Three Quick Tips for an October LSAT Retake
- Jul 09, 2015
- General LSAT Advice, LSAT
- Reviewed by: Matt Riley
In any given year, a solid portion of October LSAT test-takers are comprised of people who took the June test, weren’t quite satisfied with their score, and want to give it another shot. If this describes you — or if you’re planning to just self-study and retake — here’s how to optimize your application timeline.
1) Start today
First and foremost, I should say that the LSAT should become high-priority as soon as you decide to retake. Because so many admissions officers have cited the LSAT as the single most important factor in evaluating an applicant, it is important that you resume your studies more or less immediately after you know you’re going for the October test. Don’t put it off.
2) Identify what needs work
It’s also important to evaluate your June LSAT Score Report. Did you score significantly below your practice test range? (Were you honest with yourself on practice tests? Did you practice in realistic testing conditions? Were you as merciless with timing as your proctors were on test day?) Or, have your goals risen? Do you now insist upon a 170+?
Most importantly: evaluate your fundamentals. If you’re deciding now (in July) to retake the test, then you have ample time to master the basic skills by October, even if you’re starting at essentially Square 1. Thus, it’s critical that you scrutinize your performance and determine if you might need to go back and get some practice on diagramming questions, or buckle down and suffer through some Reading Comprehension passages.

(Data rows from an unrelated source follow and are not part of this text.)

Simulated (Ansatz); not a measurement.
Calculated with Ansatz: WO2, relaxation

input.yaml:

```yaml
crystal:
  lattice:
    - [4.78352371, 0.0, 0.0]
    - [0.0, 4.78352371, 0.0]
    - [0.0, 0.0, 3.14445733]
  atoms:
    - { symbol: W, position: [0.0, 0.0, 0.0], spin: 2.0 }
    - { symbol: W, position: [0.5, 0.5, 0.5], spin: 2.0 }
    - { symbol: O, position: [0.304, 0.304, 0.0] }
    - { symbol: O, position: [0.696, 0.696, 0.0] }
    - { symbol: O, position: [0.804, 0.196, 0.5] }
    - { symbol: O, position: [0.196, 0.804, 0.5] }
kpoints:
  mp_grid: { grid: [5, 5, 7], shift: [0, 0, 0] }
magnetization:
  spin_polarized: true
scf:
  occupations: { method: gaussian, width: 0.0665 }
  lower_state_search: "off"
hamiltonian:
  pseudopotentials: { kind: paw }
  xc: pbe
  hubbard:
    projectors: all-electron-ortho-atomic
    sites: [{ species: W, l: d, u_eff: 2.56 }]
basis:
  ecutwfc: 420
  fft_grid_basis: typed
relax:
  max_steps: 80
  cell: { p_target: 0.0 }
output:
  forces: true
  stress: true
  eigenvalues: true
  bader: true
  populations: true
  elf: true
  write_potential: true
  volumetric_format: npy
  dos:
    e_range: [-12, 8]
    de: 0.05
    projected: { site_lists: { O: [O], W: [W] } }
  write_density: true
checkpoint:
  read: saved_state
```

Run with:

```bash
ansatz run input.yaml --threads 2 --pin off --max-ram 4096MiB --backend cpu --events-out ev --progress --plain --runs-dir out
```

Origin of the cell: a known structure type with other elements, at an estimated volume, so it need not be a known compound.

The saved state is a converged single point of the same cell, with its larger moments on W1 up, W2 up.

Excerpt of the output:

3) Balance studying with preparing your application
With studying underway, it’s worth considering how your focus should be dispersed between LSAT studying and the other elements of a quality application. After all, if you’re taking the October test it’s important that you get your apps in soon after your scores are released, so as to get ahead of the curve of rolling admissions. I strongly encourage all my students in this position to consider the fact that there’ll be a few long weeks between the time of the test and the time that scores are released. That’s days on days to devote to fine-tuning your personal statement or filling out Character and Fitness assessments — days that were fully occupied by Must Be Trues and mauve dinosaurs not so long ago. This is certainly not to say that you shouldn’t get a jump on your applications, but don’t end up in a position where you’ve sacrificed significant study hours just so you can sit on your hands while you wait for your score.